As shown in FIG. 2, the first fastener clip 86 is configured to be received within first outboard slot 72 and secured therein via a detent 90. Further, the intermediate tab 84 is configured to be received within the intermediate slot 70, and the second fastener clip 88 is configured to be received within the second outboard slot 74 and secured therein via a detent 92. Additionally, as described herein in more detail, the first fastener clip 86 and/or the second fastener clip 88 are configured break at predefined impact/force loads to allow the upper cable cover 52a to separate from the upper cable support 62 and allow free movement of the HV cables to reduce pullout force on the HV cables during an impact event.

As shown in FIG. 2, the upper cable cover 52a also includes opposed semi-annular flanges 94 and 96 extending outwardly from an interior frame 98. The flanges 94 and 96 are configured to extend the second rounded cable receiving surface 82 beyond the interior frame 98. Further, flange 94 includes a convex or rounded slot 100 configured to receive a fastener 102 (e.g., a tie strap) to secure the upper cable cover 52a to the HV cables 30, 32.

With continued reference to FIG. 2, in the example embodiment, each lower cable support 64 includes a first rounded cable receiving surface 110 and a second rounded cable receiving surface 112. The first rounded cable receiving surface 110 is generally concave and configured to receive and partially surround the first HV cable 36, and the second rounded cable receiving surface 112 is generally concave and configured to receive and partially surround the second HV cable 38. It will be appreciated, however, that the lower cable support 64 may include any desired number of rounded cable receiving surfaces to accommodate a desired number of HV cables.

In the example embodiment, each lower cable support 64 also includes a pair of outboard slots 114, 116. The first outboard slot 114 is disposed at one end of the first rounded cable receiving surface 110, and the second outboard slot 74 is disposed at one end of the second rounded cable receiving surface 112, such that the first and second cable receiving surfaces 110, 112 are disposed between the outboard slots 114, 116.

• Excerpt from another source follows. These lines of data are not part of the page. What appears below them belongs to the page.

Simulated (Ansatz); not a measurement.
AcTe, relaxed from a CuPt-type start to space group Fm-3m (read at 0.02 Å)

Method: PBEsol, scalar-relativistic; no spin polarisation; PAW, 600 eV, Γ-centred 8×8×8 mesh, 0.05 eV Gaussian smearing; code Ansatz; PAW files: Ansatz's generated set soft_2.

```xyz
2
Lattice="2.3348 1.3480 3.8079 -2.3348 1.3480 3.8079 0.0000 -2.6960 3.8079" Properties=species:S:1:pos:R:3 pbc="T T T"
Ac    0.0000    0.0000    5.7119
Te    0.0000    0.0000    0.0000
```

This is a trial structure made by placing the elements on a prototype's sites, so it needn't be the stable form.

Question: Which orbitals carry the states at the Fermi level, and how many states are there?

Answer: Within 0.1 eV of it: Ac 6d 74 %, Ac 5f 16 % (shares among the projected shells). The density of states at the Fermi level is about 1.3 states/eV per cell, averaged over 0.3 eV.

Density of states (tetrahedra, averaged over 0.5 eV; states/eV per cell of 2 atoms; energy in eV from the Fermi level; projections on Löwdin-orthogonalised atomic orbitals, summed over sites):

With continued reference to FIGS. 1 and 2, each lower cable support 64 is configured to receive a lower cable cover 52b to secure the HV cables 36, 38 therebetween, as shown in FIG. 1. In the example embodiment, each lower cable cover 52b includes a first rounded cable receiving surface 120 and a second rounded cable receiving surface 122. The first rounded cable receiving surface 120 is generally concave and configured to receive and partially surround the first HV cable 36, and the second rounded cable receiving surface 122 is generally concave and configured to receive and partially surround the second HV cable 38. However, the lower cable cover 52b may include any desired number of rounded cable receiving surfaces to accommodate a desired number of HV cables.

In the example embodiment, each lower cable cover 52b also includes a pair of outboard slots 124, 126 configured to align with the pair of outboard slots 114, 116 when the lower cable cover 52b is positioned over the lower cable support 64. With the HV cables 36, 38 disposed between lower cable support 64 and lower cable cover 52b, the lower cable cover 52b is secured to the lower cable support 64 by inserting a fastener 128 (e.g., a tie fastener) through the aligned slots 114, 124 and 116, 126.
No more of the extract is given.